System identification is the science of constructing dynamical models from observed data. There are two main approaches: Prediction Error Identification (PEI) and Subspace Identification (SID). Both of them are delivering a so called parametric model, that is to say, a model of a fixed structure. Usually it is the case that the user selects the structure of the underlying system (especially in the PEI methods) or at least the order of the system (in both methods). Even though it is not necessary, a low order system is sought (that is to say, the number of the basis coefficients is relatively small) because it is often used for control purposes, so we have to keep it as simple as possible to avoid computational issues etc. This model can be used to make predictions about the future behaviour of the system given some inputs.
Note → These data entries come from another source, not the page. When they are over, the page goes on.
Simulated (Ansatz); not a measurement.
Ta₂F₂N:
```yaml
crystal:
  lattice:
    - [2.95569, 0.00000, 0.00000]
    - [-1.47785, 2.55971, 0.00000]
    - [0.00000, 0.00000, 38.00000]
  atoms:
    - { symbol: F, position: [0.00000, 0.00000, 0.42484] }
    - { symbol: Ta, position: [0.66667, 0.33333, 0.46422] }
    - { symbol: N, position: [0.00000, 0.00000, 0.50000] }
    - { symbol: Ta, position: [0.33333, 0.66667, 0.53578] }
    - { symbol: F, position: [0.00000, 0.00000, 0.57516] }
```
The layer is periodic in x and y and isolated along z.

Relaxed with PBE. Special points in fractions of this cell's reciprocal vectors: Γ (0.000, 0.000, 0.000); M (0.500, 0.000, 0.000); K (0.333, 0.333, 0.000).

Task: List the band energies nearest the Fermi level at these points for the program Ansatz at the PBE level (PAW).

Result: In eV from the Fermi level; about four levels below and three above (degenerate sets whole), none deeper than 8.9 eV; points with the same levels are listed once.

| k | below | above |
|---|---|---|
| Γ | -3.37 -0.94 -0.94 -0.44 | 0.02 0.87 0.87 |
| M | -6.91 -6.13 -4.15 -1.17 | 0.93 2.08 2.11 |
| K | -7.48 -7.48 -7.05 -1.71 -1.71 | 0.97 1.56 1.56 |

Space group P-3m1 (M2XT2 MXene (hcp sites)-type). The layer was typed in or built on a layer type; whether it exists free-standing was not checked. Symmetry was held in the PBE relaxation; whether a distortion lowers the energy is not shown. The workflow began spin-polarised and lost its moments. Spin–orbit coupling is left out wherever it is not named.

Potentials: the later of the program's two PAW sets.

On the other hand, machine learning (ML) has two main branches, classification and regression algorithms. The latter ones are also used for prediction purposes. Two of the most famous approaches in machine learning are Support Vector Machines (SVM) and Gaussian processes (GP). The main difference with the system identification techniques is that the ML techniques are delivering a non-parametric model. The latter means that the prediction for a new input is given as a function of the data points used for the "training" (learning, identification) of the model. Therefore, if we used N=1000 data points for the training, then the prediction would be expressed as a function of these data points. ML methods are more flexible since they don't require any structure selection from the user, but they face other limitations (e.g. computational effort).
Until recently the ML and the system identification techniques were developing independently. But in the latter years there is a great effort to establish a common ground (e.g. see the paper "Four encounters with system identification" from Ljung)